RAE: Oh absolutely. My husband and I are both artists and we both developed this language of design critique and use it everywhere we go. If we are talking about cars, it’s the design of the car. If we enter a room we are looking at the design of the furniture, the placement of it all, how the lamps fit with the rest of it. You take your art brain with you everywhere. It’s not something I separate or turn off.
Where Have They Gone?
Buffalo bone, sterling silver, rubies, oil paint, carved and constructed lockets and brooch on bone/box. 2017/2019, #9 in the “Natural Containments” series began in 2015.
ORR: How would you say your time at ACAD has impacted your career path now?
RAE: I think the most important thing that happened to me at ACAD is that I gained a confidence I never had before. I was shown a great deal of respect as an artist, even though I was a student. It helped me understand that there was no particular place I had to go in the world. I could belong anywhere. That was the most important thing I came away with. The art history classes, humanities classes and English classes I took were also significant for me. One English class I took changed my life.
ORR: How has your art practice evolved since you came to ACAD? You had art experience before, and art school was in the middle so I’m sure that evolution had already begun in many ways for you.
RAE: In that English class I took I realized I had to do this body of work which took me Twenty years to create. I had started it in 1998 before I went to ACAD, but I realized I had to continue it. I spent up until a few months ago putting all my efforts and resources into this project. Everything I did was to help support it. And I just finished it! Because I did that, I now have a vision practice.
I created seven or eight product lines in the meantime, ranging from fashion jewelry to sculpture that support me as an artist. They either came out of that twenty-year project or they fed that twenty-year project.

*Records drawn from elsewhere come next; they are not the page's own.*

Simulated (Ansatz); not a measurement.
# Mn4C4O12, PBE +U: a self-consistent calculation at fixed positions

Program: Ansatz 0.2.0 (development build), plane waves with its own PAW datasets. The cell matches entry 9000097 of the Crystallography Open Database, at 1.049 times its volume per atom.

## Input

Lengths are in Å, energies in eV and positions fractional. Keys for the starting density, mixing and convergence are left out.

ORR: When you are doing a project like that, which is so long term, what keeps you inspired?
RAE: When I graduated from ACAD, in my last semester I committed to doing this project. It was creating twenty-two fairy tale ring sculptures. Once I realized I was going to do that I realized it was going to be a twenty-year project. I had already been practicing my art since I was fourteen years old. It was a commitment for this to be my opus body of work. I knew these rings were going to teach me how to master this new genre I had gotten myself into. By the time I finished making this project, I knew I would be a master.
ORR: Do you feel like a master now that this project is done?
RAE: Absolutely!
ORR: That’s got to feel good.
RAE: Yes, it feels good. Some people go to school to get their Masters’ degree. But I felt like I got my Masters’ in my own way on my own terms. I don’t feel the need to go back to get more schooling anymore.
ORR: It’s good to hear that. In a lot of professions there is a very set path, but that isn’t always the artist’s way. It’s liberating to know you can find your own path and it sounds like you did that.
RAE: Yeah. Everybody’s journey is different. I just felt like I had to make these pieces and because I was making them out of silver, gold, sapphire, diamonds, and rubies, I had expensive materials to work with and the project was incredibly time consuming. Some of these rings took me 300-400 hours each. But I allowed myself to do that. And I also received a couple grants to make them. That was always great.
Sleeping Beauty/XVIII The Moon
Walrus tusk, sterling silver, dinosaur bone, oil paint, carved and constructed ring sculpture, 10”H x 3”W x 3”, #18 in the “Re-Imagined Narratives” series 1998-2019.
ORR: How do you feel about the grant writing process?
RAE: Professional development courses have helped me a lot. I love grant writing. I write grants for all types of societies and for my personal practice. You don’t get very many, but if you don’t write them you don’t get any at all. I love writing grants, though. While I am writing them I also write a task list for a piece I want to make with lots of details. It makes me all excited for the project. I think it’s important to write all kinds of proposals. Every time you write it increases your skills.
ORR: How is it that you have found your artistic niche and audience within Calgary?
RAE: I have people come to my studio all the time. I run workshops from my studio. The Albert Crafts Council has been very good to me. They have exhibited me work and been very respectful. They even put one of my pieces on the front page of their magazine.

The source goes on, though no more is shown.